Re: [PATCH v6 7/7][Resend] cpufreq: schedutil: New governor based on scheduler utilization data

From: Steve Muckle
Date: Mon Mar 28 2016 - 14:17:51 EST


On 03/26/2016 06:36 PM, Rafael J. Wysocki wrote:
>>>> +static int sugov_limits(struct cpufreq_policy *policy)
>>>> >>> +{
>>>> >>> + struct sugov_policy *sg_policy = policy->governor_data;
>>>> >>> +
>>>> >>> + if (!policy->fast_switch_enabled) {
>>>> >>> + mutex_lock(&sg_policy->work_lock);
>>>> >>> +
>>>> >>> + if (policy->max < policy->cur)
>>>> >>> + __cpufreq_driver_target(policy, policy->max,
>>>> >>> + CPUFREQ_RELATION_H);
>>>> >>> + else if (policy->min > policy->cur)
>>>> >>> + __cpufreq_driver_target(policy, policy->min,
>>>> >>> + CPUFREQ_RELATION_L);
>>>> >>> +
>>>> >>> + mutex_unlock(&sg_policy->work_lock);
>>>> >>> + }
>>> >>
>>> >> Is the expectation that in the fast_switch_enabled case we should
>>> >> re-evaluate soon enough that an explicit fixup is not required here?
>> >
>> > Yes, it is.
>> >
>>> >> I'm worried as to whether that will always be true given the possible
>>> >> criticality of applying frequency limits (thermal for example).
>> >
>> > The part of the patch below that you cut actually takes care of that:
>> >
>> > sg_policy->need_freq_update = true;
>> >
>> > which causes the rate limit to be ignored essentially, so the
>> > frequency will be changed on the first update from the scheduler.
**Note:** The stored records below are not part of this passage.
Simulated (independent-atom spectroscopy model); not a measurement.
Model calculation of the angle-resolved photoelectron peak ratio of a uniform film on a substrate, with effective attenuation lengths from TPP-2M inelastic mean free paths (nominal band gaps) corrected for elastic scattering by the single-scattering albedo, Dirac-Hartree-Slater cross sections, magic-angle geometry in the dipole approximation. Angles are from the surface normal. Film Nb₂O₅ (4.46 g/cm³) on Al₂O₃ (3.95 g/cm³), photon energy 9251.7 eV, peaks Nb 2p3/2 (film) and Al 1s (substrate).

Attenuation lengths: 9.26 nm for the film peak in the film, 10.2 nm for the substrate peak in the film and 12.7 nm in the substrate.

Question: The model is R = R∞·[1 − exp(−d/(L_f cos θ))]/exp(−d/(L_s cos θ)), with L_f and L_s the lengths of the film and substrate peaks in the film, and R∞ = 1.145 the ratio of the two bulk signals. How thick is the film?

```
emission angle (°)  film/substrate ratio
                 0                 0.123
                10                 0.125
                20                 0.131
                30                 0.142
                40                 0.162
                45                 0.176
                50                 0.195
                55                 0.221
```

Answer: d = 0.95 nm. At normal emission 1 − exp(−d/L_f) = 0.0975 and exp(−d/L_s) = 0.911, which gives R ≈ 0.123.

The scenario I'm contemplating is that while a CPU-intensive task is
running a thermal interrupt goes off. The driver for this thermal
interrupt responds by capping fmax. If this happens just after the tick,
it seems possible that we could wait a full tick before changing the
frequency. Given a 10ms tick it could be rather annoying for thermal
management algorithms on some platforms (I'm familiar with a few).

>> > Which also is why the min/max check is before the sg_policy->next_freq
>> > == next_freq check in sugov_update_commit().
>> >
>> > I wanted to avoid locking in the fast switch/one CPU per policy case
>> > which otherwise would be necessary just for the handling of this
>> > thing. I'd like to keep it the way it is unless it can be clearly
>> > demonstrated that it really would lead to problems in practice in a
>> > real system.
>
> Besides, even if frequency is updated directly from here in the "fast
> switch" case, that still doesn't guarantee that it will be updated
> immediately, because the task running this code may be preempted and
> only scheduled again in the next cycle.
>
> Not to mention the fact that it may not run on the CPU to be updated,
> so it would need to use something like smp_call_function_single() for
> the update and that would complicate things even more.
>
> Overall, I don't really think that doing the update directly from here
> in the "fast switch" case would improve things much latency-wise and
> it would increase complexity and introduce overhead into the fast
> path. So this really is a tradeoff and the current choice is the
> right one IMO.

On the desire to avoid locking in the fast switch/one CPU per policy
case, I wondered about whether disabling interrupts in sugov_limits()
would suffice. That's a rarely called function and I was hoping that the
update hook would already have interrupts disabled due to its being
called in scheduler paths that may do raw_spin_lock_irqsave. But I'm not
sure offhand that will always be true. If it isn't though then I'm not
sure what's necessarily stopping say the sched tick calling the hook
while the hook is already in progress from some other path.

Agreed there would need to be some additional complexity somewhere to
get things running on the correct CPU.

Anyway I have nothing against deferring this for now.